- Six German factories face production halt on parts shortage
- Bosnian supplier stopped deliveries over contract dispute
Volkswagen AG held emergency talks with a supplier in a dispute that caused VW to halt production of its best-selling Golf and Passat after the parts maker took the unprecedented step of cutting off deliveries of transmission and seat components.
The shutdown widened Monday to six factories across Germany, impacting 27,700 employees, or about 10 percent of VW’s domestic workforce. Commerzbank AG estimated the stoppage, now in its fifth day, could cut profit by as much as 70 million euros ($79 million) a week.
While the automaker-supplier relationship can be fraught with tension, it’s almost unheard of for a parts maker to simply stop delivering components. The two sides are meeting Monday to try to resolve the dispute on their own as they also battle with one another in court. The feud over a contract with German subsidiaries of Bosnia-based Prevent Group risks adding to VW’s woes and undermining efforts to lift sagging sales and profit at its namesake brand.
“We are really surprised that the fight is escalating to a level where production is severely impacted,” Sascha Gommel, a Commerzbank analyst, said in a note to clients. “The dispute is coming during an inconvenient time for VW,” with its reputation still marred by the emissions-cheating scandal.
Volkswagen shares rose 0.1 percent in Frankfurt trading. The stock has declined 10 percent this year, valuing the German manufacturer at 62.4 billion euros.

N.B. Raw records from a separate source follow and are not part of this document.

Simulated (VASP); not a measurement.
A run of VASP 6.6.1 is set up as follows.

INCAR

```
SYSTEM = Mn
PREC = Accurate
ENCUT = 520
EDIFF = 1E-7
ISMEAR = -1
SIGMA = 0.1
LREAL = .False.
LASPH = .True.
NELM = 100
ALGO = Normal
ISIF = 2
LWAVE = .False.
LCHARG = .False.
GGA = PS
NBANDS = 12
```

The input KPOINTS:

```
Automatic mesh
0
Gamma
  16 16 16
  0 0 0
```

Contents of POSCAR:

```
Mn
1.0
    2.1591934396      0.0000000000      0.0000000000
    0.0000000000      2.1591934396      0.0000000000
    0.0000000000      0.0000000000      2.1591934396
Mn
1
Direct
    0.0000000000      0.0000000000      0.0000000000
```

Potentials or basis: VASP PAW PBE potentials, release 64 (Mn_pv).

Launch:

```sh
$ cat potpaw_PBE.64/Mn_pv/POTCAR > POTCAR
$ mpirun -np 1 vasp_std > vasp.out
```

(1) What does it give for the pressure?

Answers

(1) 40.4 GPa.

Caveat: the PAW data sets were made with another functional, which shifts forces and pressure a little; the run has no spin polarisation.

According to Prevent, Volkswagen was seeking to pass on the costs of the crisis by squeezing suppliers, and the parts maker was forced to take a stand to secure its survival. VW is under pressure to reduce spending as it grapples with lawsuits and regulatory investigations after disclosing last September that 11 million diesel-powered cars were equipped with software designed to cheat on emissions tests. It’s set aside 18 billion euros to cover the scandal’s costs.
Prevent’s Car Trim seat-component division and ES Automobilguss transmission-parts unit suspended deliveries when Volkswagen refused to reimburse the suppliers for alterations made at their factories in anticipation of a contract that was later dropped. The parts maker had demanded 58 million euros in compensation, Sueddeutsche Zeitung reported on Sunday. The order canceled by VW involved a 500 million-euro deal with Car Trim that was scheduled to start next year, a person familiar with the matter said last week.
VW last week asked a German court to take action against Prevent for refusing to follow an order to resume deliveries. A decision on VW’s latest filing is not expected until Thursday at the earliest.
“Volkswagen continues its efforts to reach agreement with the suppliers,” the carmaker said in a statement. “Given that further developments are not foreseeable, Volkswagen is making arrangements for various flexibilization measures extending as far as short-time work,” which involves the government compensating employees for some of their lost wages.
The shutdown comes as first-half sales at VW’s namesake brand slumped 0.8 percent and the marque’s operating profit in the period tumbled 38 percent.
Prevent Group is led by Bosnian businessman Nijaz Hastor, who has sought to bolster his activities in the German auto industry. Through his Halog GmbH and Cascade International Investment GmbH holding companies, Hastor has accumulated a 15.2 percent stake in German vehicle-seat manufacturer Grammer AG.
The conflict highlights the degree to which a parts maker can disrupt output as automakers rely increasingly on suppliers to produce a large portion of their vehicles while pushing them to cut prices. Volkswagen, like most automakers, uses just-in-time manufacturing, meaning its parts are delivered directly to the assembly line without being stored in a warehouse first. While that lowers costs, it also means that when there’s a disruption, it quickly ripples through the production chain.
“At least the negotiators are at the table again,” Olaf Lies, a Volkswagen supervisory board member and economy minister of the state of Lower Saxony, said Monday on DeutschlandRadio. “It will not only be about the question of the current contract, which has now been rescinded, but it will probably also be about the question of how the next months and years will look.”